The structure then would seem to suggest a deterministic view of life. That individuals' fates are sealed and that there is very little that they can do to change them. The novel's content however constantly contradicts this reading and ultimately appears to move from a deterministic to an individualist viewpoint. But how do the events of 1978-1980 affect a novel that appears to completely ignore the political for the personal and the fictional?
Early on in the novel the narrator tells us about Tramps:
"The reason they are tramps is that they have no money. The reason they have no money is that they won't sell anything, which is what nearly everyone else does. You sell something, don't you, I'm sure? I know I do. Why don't they? Tramps just don't want to sell their time. Selling time, time sold: that's the business we're all in. We sell our time, but they keep theirs, but they don't get any money, but they think about money all the time. It's an odd way of going about things being a tramp. Tramps like it, though. Being a tramp is increasingly popular, statistics show, there are more and more tramps doing without money all the time" (Amis, p.23).

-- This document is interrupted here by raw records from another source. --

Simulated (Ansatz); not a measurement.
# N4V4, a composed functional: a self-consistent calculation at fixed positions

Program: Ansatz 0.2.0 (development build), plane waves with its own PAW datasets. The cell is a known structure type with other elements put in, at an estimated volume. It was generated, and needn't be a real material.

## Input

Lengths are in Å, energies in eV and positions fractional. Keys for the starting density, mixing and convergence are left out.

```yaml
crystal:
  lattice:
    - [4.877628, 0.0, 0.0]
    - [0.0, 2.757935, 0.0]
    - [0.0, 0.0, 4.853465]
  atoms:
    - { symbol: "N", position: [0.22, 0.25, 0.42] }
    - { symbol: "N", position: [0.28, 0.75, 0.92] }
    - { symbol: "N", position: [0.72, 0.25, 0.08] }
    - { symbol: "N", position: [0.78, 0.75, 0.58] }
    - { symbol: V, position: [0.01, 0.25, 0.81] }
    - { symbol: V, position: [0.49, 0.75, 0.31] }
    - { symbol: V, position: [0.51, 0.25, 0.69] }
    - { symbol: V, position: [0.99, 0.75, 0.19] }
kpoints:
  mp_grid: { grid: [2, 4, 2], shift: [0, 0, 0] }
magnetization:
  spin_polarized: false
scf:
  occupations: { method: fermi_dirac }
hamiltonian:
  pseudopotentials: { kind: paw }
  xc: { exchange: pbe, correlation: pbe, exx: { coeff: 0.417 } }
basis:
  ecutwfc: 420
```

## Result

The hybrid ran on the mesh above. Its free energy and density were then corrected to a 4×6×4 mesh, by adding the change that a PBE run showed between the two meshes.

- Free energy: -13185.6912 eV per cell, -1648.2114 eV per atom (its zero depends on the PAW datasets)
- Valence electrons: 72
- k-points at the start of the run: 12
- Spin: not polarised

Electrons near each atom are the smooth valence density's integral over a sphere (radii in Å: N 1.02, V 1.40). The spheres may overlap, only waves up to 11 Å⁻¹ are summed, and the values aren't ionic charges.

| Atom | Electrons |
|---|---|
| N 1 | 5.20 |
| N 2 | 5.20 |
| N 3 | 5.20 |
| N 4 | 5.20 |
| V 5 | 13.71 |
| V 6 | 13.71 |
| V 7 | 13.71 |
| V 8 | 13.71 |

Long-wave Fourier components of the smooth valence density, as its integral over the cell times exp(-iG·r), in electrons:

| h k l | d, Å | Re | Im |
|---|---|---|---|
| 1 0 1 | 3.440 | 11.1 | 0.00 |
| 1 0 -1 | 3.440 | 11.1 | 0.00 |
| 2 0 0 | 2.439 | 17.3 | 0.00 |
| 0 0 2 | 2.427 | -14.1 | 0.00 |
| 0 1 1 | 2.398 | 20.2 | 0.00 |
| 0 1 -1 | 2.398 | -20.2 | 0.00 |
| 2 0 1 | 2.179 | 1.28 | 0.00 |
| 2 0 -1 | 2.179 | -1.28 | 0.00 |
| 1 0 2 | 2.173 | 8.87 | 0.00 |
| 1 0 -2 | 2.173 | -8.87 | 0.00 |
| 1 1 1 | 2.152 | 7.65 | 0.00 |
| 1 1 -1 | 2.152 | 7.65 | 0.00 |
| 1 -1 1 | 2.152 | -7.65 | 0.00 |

This passage indicates two things useful in historicising the novel. One is the individual's relation to capital, while the other, which I will explore later, is an increase in homelessness.
The narrator's statement that "Selling time [is] the business we're all in" re-expresses Marx's notion of labour power for the late 1970s, reducing it from the capacity to labour to a more basic unit, Time. Marx's interpretation of labour power is:
"... the aggregate of those mental and physical capabilities existing in the physical form, the living personality, of a human being, capabilities which he sets in motion whenever he produces a use-value of any kind" (Marx, Capital p. 270).
For Marx then the fact that all workers have to sell is their capacity to work means that ultimately all workers become commodities bought and sold in the market place. For the narrator however time is the only commodity an individual possesses. Like Marx the narrator presents the exchange of capital for commodities as a necessary requirement for life. The difference being that the narrator sees time as the commodity rather than the individual. This indicates that individuals may have some control over their position in the system.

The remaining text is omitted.